/anonymization-with-gitpod

Anonymize production data to use in your CDEs

Primary LanguagePython

Anonymizing Data in Ephemeral Environments

This is a demo application for ephemeral development environments, such as testing, staging, and sandbox setups. It can be used for reference or as a starting point to build vendor specific architectures that work with Privacy Dynamics. The application is designed to be as simple and basic as possible.

A reference architecture

The reference architecture we propose is designed specifically for ephemeral development environments. These environments often contain subsets of production data, making it essential to safeguard Personally Identifiable Information (PII) and other sensitive details.

Key components:

  1. Source data. This component represents the data that needs to be anonymized. It could be a database, file storage, or any other data repository. In this example, the source data is a PostgreSQL container seeded from a synthetically generated JSON document.
  2. Anonymization engine. The anonymization engine is the core component responsible for processing and transforming data to remove sensitive information. Privacy Dynamics serves as the anonymization engine in this example.
  3. Anonymized data. An anonymized copy of the source data that is used for development and testing purposes while protecting individual privacy.

The application contains two services, a front-end and back-end, both written in Python. The back-end contains a fake dataset of users to represent a production database.

For the demonstration, two instances of the app should be started. One instance to represent a production application and the second instance to represent a development or preview environment. Privacy Dynamics connects to the first instance, anonymizes data in memory, and writes the anonymized copy to the second instance.

Leveraging Privacy Dynamics

The demonstration relies on the Privacy Dynamics Software-as-a-Service (SaaS) platform to anonymize the dataset. In order for Privacy Dynamics to work, it must be able to connect to both the source and destination databases. In most cases, networking adjustments must be made to make the databases accessible by Privacy Dynamics.

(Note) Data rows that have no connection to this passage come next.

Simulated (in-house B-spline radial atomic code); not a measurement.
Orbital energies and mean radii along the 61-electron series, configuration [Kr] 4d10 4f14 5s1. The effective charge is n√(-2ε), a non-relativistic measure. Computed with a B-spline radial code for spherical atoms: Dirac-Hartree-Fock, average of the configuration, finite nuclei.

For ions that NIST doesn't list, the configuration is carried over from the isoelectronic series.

Once connectivity to the databases is established, a base environment can be used to store an anonymized copy of production data, refreshed on an hourly, daily, or weekly schedule. Database snapshots are used to copy and replicate the anonymized data to n number of remote environments.

Getting started

You can run a single instance of the application locally. All you need to get started is Docker installed on your local machine.

  1. Start the application with docker compose -up --build. This will seed the PostgreSQL database with data from the JSON file.
  2. Navigate to http://localhost:5000 in your browser.